Page MenuHomePhabricator

Deepcat should not rely on blazegraph's gas service
Closed, ResolvedPublic

Description

As part of the migration away from blazegraph the deepcat keyword should stop relying on blazegraph custom extensions.
In T425472 @AWesterinen-WMF is exploring ways to to rewrite queries relying on this feature.

The current approach is:

SELECT ?out (MIN(?d) AS ?depth) WHERE {
 BIND (<$input_category> AS ?in)
  { BIND (<$input_category> AS ?out) . BIND(0 AS ?d) }
  UNION { ?out mediawiki:isInCategory ?in . BIND(1 AS ?d) }
  UNION { ?out mediawiki:isInCategory/mediawiki:isInCategory ?in . BIND(2 AS ?d) }
  UNION { ?out mediawiki:isInCategory/mediawiki:isInCategory/mediawiki:isInCategory ?in . BIND(3 AS ?d) }
  UNION { ?out mediawiki:isInCategory/mediawiki:isInCategory/mediawiki:isInCategory/mediawiki:isInCategory ?in . BIND(4 AS ?d) }
  UNION { ?out mediawiki:isInCategory/mediawiki:isInCategory/mediawiki:isInCategory/mediawiki:isInCategory/mediawiki:isInCategory ?in . BIND(5 AS ?d) }

} GROUP BY ?out ORDER BY ?depth LIMIT $limit

The limitation is that we must have a limit on the depth.

AC:

  • rewrite and test the deepcat sparql query to use standard SPARQL
  • deepcat should use standard SPARQL to fetch the category graph

Event Timeline

Restricted Application added a subscriber: Aklapper. · View Herald Transcript
dcausse triaged this task as High priority.
dcausse updated the task description. (Show Details)
dcausse edited subscribers, added: AWesterinen-WMF; removed: AWesterinen.

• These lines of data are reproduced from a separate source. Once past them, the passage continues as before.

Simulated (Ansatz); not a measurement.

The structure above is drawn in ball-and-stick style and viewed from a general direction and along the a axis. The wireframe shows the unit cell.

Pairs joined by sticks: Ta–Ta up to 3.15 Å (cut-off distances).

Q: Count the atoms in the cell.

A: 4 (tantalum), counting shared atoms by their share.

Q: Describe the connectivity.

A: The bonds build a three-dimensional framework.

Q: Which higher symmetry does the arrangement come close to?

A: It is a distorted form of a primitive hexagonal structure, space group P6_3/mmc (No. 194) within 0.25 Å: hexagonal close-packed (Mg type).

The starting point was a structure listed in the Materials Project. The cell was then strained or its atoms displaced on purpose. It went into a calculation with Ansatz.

Tested the rewrite and it returns the same set of results, when the limit is reached the results are slightly different but this is totally expected. We don't guarantee stable results on very large trees.

Change #1285791 had a related patch set uploaded (by DCausse; author: DCausse):

[mediawiki/extensions/CirrusSearch@master] Deepcat: do not use custom blazegraph feature

https://gerrit.wikimedia.org/r/1285791

This is really great news!

Tested the rewrite and it returns the same set of results, when the limit is reached the results are slightly different but this is totally expected. We don't guarantee stable results on very large trees.

Do you expect any change in runtime and resource requirements?

Change #1285791 merged by jenkins-bot:

[mediawiki/extensions/CirrusSearch@master] Deepcat: do not use custom blazegraph feature

https://gerrit.wikimedia.org/r/1285791

This is really great news!

Tested the rewrite and it returns the same set of results, when the limit is reached the results are slightly different but this is totally expected. We don't guarantee stable results on very large trees.

Do you expect any change in runtime and resource requirements?

No, I don't think so, it might possibly timeout more often but testing random categories I did not notice a runtime difference.
Concerning resources I know the gas service is actually kind of hungry.